As a follow up on one of our older posts (here) I figured I should share the presentation and content I recently delivered at RMOUG in Denver. Some of the information can be found in this great paper on OTN, but I wanted to also share a little bit on the practical side of really applying this... One of the goals we set out for in 11g Release 2 of the database is to make life simple and easy when using parallel processing.
To make this all simpler for you, we are doing things like Automatic DOP which is - as the name says - a way of having Oracle determine the degree of parallelism based on a set of criteria and some initialization parameter settings. For the casual reader, this is only available as of 11g Release 2 of Oracle Database, so don't go look for the parameters in an older release.

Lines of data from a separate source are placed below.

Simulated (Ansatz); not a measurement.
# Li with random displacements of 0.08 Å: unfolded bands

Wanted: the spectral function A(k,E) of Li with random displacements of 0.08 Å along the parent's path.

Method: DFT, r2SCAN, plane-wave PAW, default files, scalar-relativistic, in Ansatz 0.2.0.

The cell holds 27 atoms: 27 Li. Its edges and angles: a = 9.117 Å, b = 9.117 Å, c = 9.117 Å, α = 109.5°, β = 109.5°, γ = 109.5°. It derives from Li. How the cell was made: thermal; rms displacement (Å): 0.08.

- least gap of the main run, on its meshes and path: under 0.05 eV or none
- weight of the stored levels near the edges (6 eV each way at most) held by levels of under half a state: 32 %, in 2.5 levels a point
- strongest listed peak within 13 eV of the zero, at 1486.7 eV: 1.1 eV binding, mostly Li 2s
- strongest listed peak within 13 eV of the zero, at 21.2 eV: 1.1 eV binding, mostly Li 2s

To enable the features in 11g Release 2, use the parallel_degree_policy parameter (by default this stuff is off - parameter is set to manual). For Auto DOP, setting this to limited is sufficient. If you want more functionality (in-memory parallel processing and parallel statement queuing parallel_degree_policy should be set to auto).
As the name says and the above description implies, Auto DOP, or Automatic Degree of Parallelism is Oracle determining the parallel degree with which to run a statement (DML, DDL and queries) based on the fastest possible plan as determined by the optimizer. That means that the database parses a query, calculates the cost and then calculates a DoP to run with. The cheapest plan may be to run serial, which is also an option. The following illustrates the decision making process:
The threshold that is prominently mentioned above is set by parallel_min_time_threshold. The default of this parameter is 10 seconds. If you want to run more statements in parallel, make sure to reduce that number so that more plans qualify for parallel evaluation.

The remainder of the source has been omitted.